When I think back to my wonder years as a middle school student, some of my fondest memories were those made on field trips to Orchestra Hall for the Sphinx Competition or to the ISKCON Temple of Detroit. Getting out of class, leaving the school and traveling to a new destination was always exciting to me because these adventures allowed me to discover something new.
As part of my role as the Operations Coordinator at the University YES Academy, I have worked as a chaperone for field trips to the Detroit Institute of the Arts and the University of Michigan. The core of the University YES Academy’s mission is to close the achievement gap by providing an academic environment that prepares Detroit’s young scholars for four-year colleges or universities. UYA’s rigorous curriculum paired with experiential learning supports and motivates our students to achieve academic success.

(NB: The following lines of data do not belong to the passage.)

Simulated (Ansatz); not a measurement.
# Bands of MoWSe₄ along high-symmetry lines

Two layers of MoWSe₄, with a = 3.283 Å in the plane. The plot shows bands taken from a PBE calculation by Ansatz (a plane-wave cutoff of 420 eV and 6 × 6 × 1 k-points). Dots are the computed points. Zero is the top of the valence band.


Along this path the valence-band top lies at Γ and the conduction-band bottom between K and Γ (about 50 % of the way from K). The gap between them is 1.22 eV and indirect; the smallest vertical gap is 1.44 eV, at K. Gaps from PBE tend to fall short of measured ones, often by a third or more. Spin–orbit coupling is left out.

Guiding the UYA scholars through their enriched experiences outside of the school campus certainly helps me see the impact University YES Academy has in the lives of our scholars. Educating Detroit’s youth is not only about bottom line test results, but it’s also about creating an education system that embraces qualitative and quantitative measures of achievement. In Detroit, those meaningful interactions a student makes with the DIA’s Hale Woodruff painting Ancestral Memory or their first step in the U of M undergraduate library are steps toward building a better education system for our youth. As a Challenge Detroit Fellow, I am grateful that I have the chance to be apart of a work community that strives to be a positive agent of change in Detroit’s education system.